Gilda O'Neill was born in 1951 in Bethnal Green and grew up in the East End of London. Her grandmother ran a pie and mash shop, her grandfather was a Thames tug skipper and her Great Uncle Tom was a minder in a gambling den in Limehouse – London’s original Chinatown.

Having left school aged fifteen, she later returned to education as a mature student and went on to take three university degrees. She is the author of My East End, her best selling book charting Cockney London from pre-history to the modern day, and eleven novels all set in and around the East End. Her most recent book, Our Street, focuses on the lives and times of so-called ordinary east Londoners as they tell their extraordinary stories of what it was like to live on the civilian front line  -the homefront - during the Second World War.
 


interview...

Our Street  is a very personal book. What inspired you to write it?

 Following the publication of My East End, I was genuinely surprised at the response to what I had thought of as a book with only local interest. I received letters from all over the world – including, amazingly, Hawaii! - with people saying how they could relate to the book not because they were all originally from East London, but because they could recognize the experience of living in close communities of working people that were going through increasingly rapid moments of change. Those letters which did come from Eastenders often thanked me for telling ‘our story’ – a sentiment which really touched me as my mother and grandmother were great tellers of tales about ‘the old days’, and it made me feel closer to them, part of a tradition; in those letters they offered their own stories in case I should consider writing a follow up. Unsurprisingly, a lot of those stories related were from the Second World War – it was, after all, an astonishing period in which to live: time of global conflict but when people still had to get on with their everyday lives. To paraphrase the words of one gentleman who spoke to me – while it was terrible, of course, what happened in New York on September 11th, that was one day, we had to live through it for six long years. I was so moved and humbled – and, it has to be said, sometimes really amused – by the stories I was told that I couldn’t do anything other than write Our Street, and to record them in a way that I hope does justice to that incredibly brave and resilient generation.

Many people you interviewed for the book viewed World War Two as a Golden Age of the East End.  Do you agree?

I think what people were talking about was a time when not only were they young, but when they also had a real purpose in life, vital roles to fulfil in what, it is generally agreed, was a truly just war. And even though they were living their lives day in day out with the fear of bombing, death and loss on their very doorsteps they were in communities and extended families which offered them support and succour in a way that was lost forever for many of them following the war. There was a widely held view that what the Luftwaffe started with the Blitz, the planners finished off once and for all when they broke up those organic communities and neighbourhoods in the post-war slum clearances.

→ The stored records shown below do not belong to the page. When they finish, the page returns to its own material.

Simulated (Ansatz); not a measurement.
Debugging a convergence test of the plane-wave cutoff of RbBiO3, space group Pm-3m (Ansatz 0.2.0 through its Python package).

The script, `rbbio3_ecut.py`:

How did you collect the stories that form the book? What was the most shocking piece of research you discovered?

As I mentioned earlier, I was approached by a lot of people who had read My East End, so that was my start – as, of course, were my own family’s stories – but I also contacted local and regional newspapers, and mentioned my research on various radio stations on which I sometimes appear. With people talking to their friends and family about the book, the research soon took on a life of its own. Some of it was even conducted via e-mail with an Eastender who was touring America with his wife in a motor home! While all of the stories were extraordinary – being born post-war, in 1951, I am still in awe of how these amazing people just ‘got on with it’ – some of them were upsetting, not to say shocking. For instance, while some evacuees had kind and loving temporary homes with stand-in parents who they would remain in touch with all their lives, some of the evacuation experiences were little more than cases of child abuse – I found it incredible that adults could be so cruel to children, especially bewildered little ones far away from home.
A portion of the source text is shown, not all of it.